When is Mides Going to get its Bugs Fixed
Posted: December 19th, 2010 | Author: irv | Filed under: iPhone, Lifestyle, mides, Objective-C | Tags: design, future, mides, update, zigzag | No Comments »A few people have been asking me when Mides is going to get its bugs fixed. A few others are asking about Git & Subversion, yet a few others have been asking me about code completion, syntax highlighting and shortcuts. I thought I would take a moment to post about what I have been doing, what the future of Mides looks like, and what I hope to be doing.
A few months ago, 5 to be exact, I thought I was in a stable place, where the coding challenges were hard, but not too hard, I worked with some great people, and we were having a great time. Well, most of that was true, unfortunately the stability thing became an issue, and I started looking for a new job. I was contacted by an awesome founder looking for a technical co-founder to help revolutionize the concept of whiteboarding with a strong focus on usability. I accepted, and am now the CTO and Co-Founder of ZigZag.

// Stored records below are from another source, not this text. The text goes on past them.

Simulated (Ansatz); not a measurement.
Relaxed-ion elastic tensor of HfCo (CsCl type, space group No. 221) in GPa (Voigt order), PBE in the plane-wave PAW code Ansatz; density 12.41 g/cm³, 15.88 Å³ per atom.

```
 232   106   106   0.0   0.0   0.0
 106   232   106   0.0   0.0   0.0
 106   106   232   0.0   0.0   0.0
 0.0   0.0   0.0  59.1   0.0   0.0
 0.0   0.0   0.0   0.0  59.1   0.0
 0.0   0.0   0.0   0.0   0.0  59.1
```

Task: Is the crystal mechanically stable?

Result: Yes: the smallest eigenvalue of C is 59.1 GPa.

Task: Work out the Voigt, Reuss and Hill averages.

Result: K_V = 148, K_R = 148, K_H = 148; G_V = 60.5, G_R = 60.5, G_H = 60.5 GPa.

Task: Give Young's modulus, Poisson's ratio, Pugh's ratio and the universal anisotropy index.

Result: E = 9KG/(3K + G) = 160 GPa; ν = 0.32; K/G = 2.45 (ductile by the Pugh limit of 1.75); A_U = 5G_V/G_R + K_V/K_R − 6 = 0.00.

Since we are a lean / agile outfit, we have an iteration loop that consists of building stuff and putting it in front of customers, and repeating. I am having so much fun, and there is so much to do that there just isn’t time to do anything else. When I was working at my old job, the breakdown looked like this:
I just had the ability to do a ton more stuff, and one of the things that I really wanted, and still want to do, is make it possible to do serious development while mobile. The thing is that right now I just flat out don’t have time to work on it. My available time and space for working on other projects looks more like this now:
So what do I see as the future of Mides. Well, after ZigZag gets funded, which will take a ton of work, fortunately less from me since I have a non-technical co-founder who is awesome at sales, and we can hire a few quality engineers and usability people, I’d like to come back to it. Its a tool that I currently use for working on our RoR web stuff, and since we use GitHub, pivotal, and AWS, I’d like to build in more integration with those tools. I originally built Mides so that I could be more efficient, and I still see it as a tool for doing that. Some things that likely will go away are plain old FTP access. It is too complicated to support FTP, and I can’t find a library that isn’t encumbered by the GPL, so that probably will go away since I have to write it all from scratch for it to work.
What will stay, and get added? Some other things that I would like to add include code coloring, git and subversion, more RoR support, a shell to work in AWS, a service to compile and run code in an on-demand instance, some other goodies like that. I am currently thinking about that kind of stuff in the few seconds between when I am hacking Erlang, and Objective-C… Granted those seconds are precious and hard to come by, so while I am not saying that I will be dropping work on Mides entirely I am not going to be doing any sort of hard core coding on it until ZigZag Board is completely off the ground and flying, which I hope is soon, I am putting everything I have into it.
The good side is that when I do start working on Mides again, the quality of the implementation will be much higher as my Obj-C skills are improving by leaps and bounds. I am constantly amazed by the stuff that is possible on the iPad and iPhone, not that it isn’t challenging to work with, but it is an awesome platform.
Changing jobs was a great decision for me, I am challenged by something new and different every day that I log in. I was atrophying before, and now I find myself asking myself what is important to do right now, and what can we ship right now so we can learn from our customers. It is a much healthier place to be in, even though it is tinged by paranoia about money. I am becoming a much more focused developer, and working with a co-founder who can clearly articulate his vision for the product, and who is also well versed in lean / agile, is hopefully going to make me an even better leader than I have been in the past. Unfortunately my other projects will have to take a seat way, way back in the balcony.
I hope to get through even some of that for Mides eventually, if I can, then my vision for Mides will be complete. It might take a couple of years, but I still want to do it. Building tools is extremely difficult, not the least because developers are frequently not willing to pay for tools ( thanks Sun! ), they are incredibly critical of said tools, and getting the usability story right is nearly impossible. That non-withstanding, I have learned a bunch from people using Mides, other developers are typically very clear about bugs, and the offers of support and help have been wonderful. Well, that’s the news, I felt I should update everyone on the status of Mides. It is definitely a side-project, and is likely to remain one, I can’t really see any reasonable business behind it, it is fun to work on, and will continue to be.